Our brains are smart. They don't want to waste energy learning pointless things. If you don't have goals, you won't have a drive to program. You have to want to do something that there is no existing software to build. This will give you the incentive to learn. If you don't have goals, the rest is a waste.

2. Migrate to a developer friendly operating system.

IME Windows is not developer friendly. It is designed to cocoon the user in a gui that hides the underlying mechanism of how things work. So if you use Windows, it is best to learn a Unix based operating system. For example, Ubuntu or other Linux, Mac OSX, or a BSD (e.g. FreeBSD).

All the programming wizards I knew in college used Linux on their home PC, without exception. This was back in the late 1990s, so it was no small feat. I wanted to be like them, and eventually Ubuntu made it easy enough that I could overcome my own Windows induced laziness. So I recommend migrating to Ubuntu, and hanging out on ubuntuforums. Likely, you will need to migrate fully. If you must run Windows, have it be from VM in your Ubuntu box (e.g. Virtualbox).

In getting your Ubuntu box setup the way you want it, make google site:ubuntuforums.org your friend. Often the answer involves the command line or scripting. Scripting is a valid form of programming, and often the best choice in the systems administration domain. This will give you more familiarity with getting your hands dirty. If you hang out on those forums, you will also read tips on how to solve particular problems, so it seems less daunting.

The other reason why something like Ubuntu is developer friendly, is that you can easily and automatically download and install pretty much any tools (e.g. compiler, interpreter) for any language you want, for free, and probably not even costing any bandwidth if your ISP hosts an Ubuntu mirror. Bang. You're programming. Don't like it? Try another language.
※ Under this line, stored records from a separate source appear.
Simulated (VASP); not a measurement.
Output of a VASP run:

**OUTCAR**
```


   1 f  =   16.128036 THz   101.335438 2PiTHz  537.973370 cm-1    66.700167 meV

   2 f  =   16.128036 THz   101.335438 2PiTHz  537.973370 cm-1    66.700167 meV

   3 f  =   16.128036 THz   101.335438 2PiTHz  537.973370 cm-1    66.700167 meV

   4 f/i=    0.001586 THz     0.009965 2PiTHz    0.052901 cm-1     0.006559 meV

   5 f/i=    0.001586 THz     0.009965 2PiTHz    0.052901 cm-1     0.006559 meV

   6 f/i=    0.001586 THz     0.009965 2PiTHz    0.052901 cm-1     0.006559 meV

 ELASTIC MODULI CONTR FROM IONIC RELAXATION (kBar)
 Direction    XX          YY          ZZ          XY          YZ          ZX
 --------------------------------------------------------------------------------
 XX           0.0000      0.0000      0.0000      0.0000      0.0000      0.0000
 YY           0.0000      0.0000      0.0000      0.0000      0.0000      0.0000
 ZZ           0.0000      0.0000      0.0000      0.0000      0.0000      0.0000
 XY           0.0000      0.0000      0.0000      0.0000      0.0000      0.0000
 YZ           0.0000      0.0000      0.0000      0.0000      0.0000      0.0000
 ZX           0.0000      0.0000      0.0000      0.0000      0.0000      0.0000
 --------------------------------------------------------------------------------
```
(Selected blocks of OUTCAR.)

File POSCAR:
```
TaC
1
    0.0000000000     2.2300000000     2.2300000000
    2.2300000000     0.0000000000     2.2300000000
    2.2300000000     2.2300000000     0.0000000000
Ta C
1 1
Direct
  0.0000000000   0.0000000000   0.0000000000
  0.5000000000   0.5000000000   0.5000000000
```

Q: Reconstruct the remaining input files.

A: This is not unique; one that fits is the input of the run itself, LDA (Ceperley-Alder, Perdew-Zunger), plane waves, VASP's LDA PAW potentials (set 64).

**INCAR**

Running Unix on all my computers forces me to get my hands dirty, which gave me confidence to try more, gives me more power, and hence has vastly increased my ability as a programmer.

3. Learn the tools

Learning to use an editor such as vim will give you knowledge to use vi, which is present on every Unix install, and over ssh. This is reason enough to learn it. Additionally, vim is an extremely popular and powerful editor with in-built syntax highlighting for many, many languages. This lowers the barrier to trying new things.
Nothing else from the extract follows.